> Imo, Scala is the most advanced language on the jvm, far outclassing Kotlin, Clojure, and Java in terms of expressiveness.
Exactly why I don’t want any new scala code on my team. We don’t need engineers spending three days arguing about pedantic differences in the language because something can be done 8 different ways. And who wants to maintain something in scala that they didn’t write? It’s a nightmare.
I mean, as long as everyone agrees to use purely functional constructs and heavy use of monadic intetfaces, I haven’t found it a problem. Without mutability and with referential transparency for all structures, I think it’s fine.
The problem is when you have a Java guy on the team who writes crap OO code. That’s when it becomes impossible to reason about. We had a rule on my last scala dev team that if you wanted to use a var or a structure from collection.mutable, you had to give a presentation on why it was necessary.
That sounds a bit reductionist, as if 'heavy use of monadic interfaces' would be kind of a silver bullet. There's a lot of concepts to internalize before being able to build large scale systems using categorical abstractions: Monads, monad transformers, free monads, applicatives, arrows, ...
When to choose what? Probably leave the choice to library-implementors mostly. Still, should the bar to implement a library be set so high? The middle ground seems to be what e.g. Rust is doing. No explicit categorical types, use functions where functions make sense, i.e. for most stuff that isn't I/O.

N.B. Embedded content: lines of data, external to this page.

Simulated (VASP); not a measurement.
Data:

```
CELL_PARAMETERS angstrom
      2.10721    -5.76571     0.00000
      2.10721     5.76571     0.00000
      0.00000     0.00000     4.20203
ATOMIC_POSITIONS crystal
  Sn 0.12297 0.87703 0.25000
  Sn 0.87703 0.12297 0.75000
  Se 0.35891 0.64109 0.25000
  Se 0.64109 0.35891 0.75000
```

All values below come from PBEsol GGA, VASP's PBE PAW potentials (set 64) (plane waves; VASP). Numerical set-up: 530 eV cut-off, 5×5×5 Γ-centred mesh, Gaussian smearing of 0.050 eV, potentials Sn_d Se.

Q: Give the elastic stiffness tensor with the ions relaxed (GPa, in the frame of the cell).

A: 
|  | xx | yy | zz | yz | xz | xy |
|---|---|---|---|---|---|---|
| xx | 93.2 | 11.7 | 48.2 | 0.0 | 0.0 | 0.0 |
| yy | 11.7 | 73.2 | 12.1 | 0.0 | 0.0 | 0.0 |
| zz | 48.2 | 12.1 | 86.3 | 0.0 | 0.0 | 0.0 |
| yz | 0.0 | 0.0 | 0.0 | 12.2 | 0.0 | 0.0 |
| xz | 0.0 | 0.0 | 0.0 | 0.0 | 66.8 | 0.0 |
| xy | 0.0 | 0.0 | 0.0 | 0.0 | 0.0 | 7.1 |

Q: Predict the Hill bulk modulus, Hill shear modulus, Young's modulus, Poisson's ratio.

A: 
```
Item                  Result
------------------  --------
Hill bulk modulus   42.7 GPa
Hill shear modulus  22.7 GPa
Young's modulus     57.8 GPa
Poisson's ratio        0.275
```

Certainly monads, semigroups, etc etc aren’t the silver bullet a lot of people think they are. But it is amazing how many forms of computation can be formalized into these structures. Of course, just because you can doesn’t mean you should. A lot of times it just makes things more complicated for no benefit (a lot of IO monads fall into this category I think).
But there is a big benefit to using these category structure: you don’t have to think as hard about the underlying implementation because you know it must obey certain laws. Also category theory interfaces tend to be pretty simple and easy to learn: most of are defined by a couple functions and a couple laws.
Everyone knows how to map or flatMap, and that’s really all you need in a lot of code!
Exactly why I don’t want any new scala code on my team. We don’t need engineers spending three days arguing about pedantic differences in the language because something can be done 8 different ways. And who wants to maintain something in scala that they didn’t write? It’s a nightmare.